The toolkit supports advanced optimization techniques such as weight quantization, activation quantization, and model sparsification. These techniques enable users to reduce the computational and memory requirements of large models while maintaining model quality. Compression jobs can be executed within Notebook environments or automated pipelines, helping organizations reduce hardware costs and improve inference performance.
Event-Driven Autoscaling
Event-driven autoscaling capabilities have been introduced through integration with KEDA, enabling model inference services to automatically scale based on real-time workload signals.
Unlike traditional autoscaling strategies that rely solely on CPU or GPU utilization, event-driven autoscaling can react to metrics such as request rate, queue length, or message events. This enables more responsive scaling of inference services and improves overall resource efficiency and system stability.
Notebook Base Image Library
A new Notebook base image library has been added to provide prebuilt development environments for data science and AI workloads.
These images include commonly used machine learning frameworks, deep learning libraries, and data processing tools, allowing users to quickly start Notebook environments for experimentation and model development while reducing environment setup overhead.
TrustyAI Drift Detection
The platform introduces model drift detection capabilities powered by TrustyAI.
This feature continuously monitors inference data distributions and model behavior to detect potential data drift or prediction drift in production environments. It helps teams identify model performance degradation early and maintain the reliability of deployed AI systems.
Safety Guardrails
Safety guardrails for generative AI applications have been introduced through TrustyAI.
This feature enables policy-based monitoring and filtering of model outputs, allowing organizations to detect and restrict unsafe or non-compliant content generated by AI models. It helps improve the safety, governance, and compliance of generative AI services.
Language Model Evaluation Harness
A language model evaluation harness has been introduced to support standardized evaluation of large language models.
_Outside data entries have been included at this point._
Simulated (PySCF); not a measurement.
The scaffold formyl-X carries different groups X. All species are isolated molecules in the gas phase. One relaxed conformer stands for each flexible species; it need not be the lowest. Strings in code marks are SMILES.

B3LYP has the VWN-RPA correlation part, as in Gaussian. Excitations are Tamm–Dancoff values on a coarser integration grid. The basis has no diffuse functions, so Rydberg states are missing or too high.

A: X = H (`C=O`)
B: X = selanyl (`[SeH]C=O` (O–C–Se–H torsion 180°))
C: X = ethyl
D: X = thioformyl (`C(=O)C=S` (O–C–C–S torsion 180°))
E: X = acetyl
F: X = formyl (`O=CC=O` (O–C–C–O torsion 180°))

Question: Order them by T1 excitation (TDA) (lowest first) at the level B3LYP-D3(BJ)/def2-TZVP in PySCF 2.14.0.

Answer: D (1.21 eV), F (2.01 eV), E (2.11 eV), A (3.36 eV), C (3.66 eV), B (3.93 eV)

The evaluation framework supports multiple benchmark tasks and datasets, enabling users to systematically measure model performance and make data-driven decisions when selecting or optimizing models.
Deprecated Features
None.
Fixed Issues
- When updating the inference service resource yaml through the page, the volumeMount field is missing, which can cause the inference service to fail to start properly
- In older versions, GraphQL queries (POST by default) were incorrectly intercepted by the gateway layer and checked for create permission. In the new version, requests sent to the /api/graphql interface are correctly treated as get read permissions by the RBAC interceptor, ensuring that users with read-only roles can read and access page content containing GraphQL data streams without problems.
Known Issues
- After deleting a model, the list page fails to reflect the deletion result immediately, and the deleted model still briefly exists in the list. Temporary solution, manually refresh the page.
- Modifying library_name in Gitlab by directly editing the readme file does not synchronize the model type change on the page.
Temporary solution: Use UI operation to modify the library_name to avoid direct operation in Gitlab.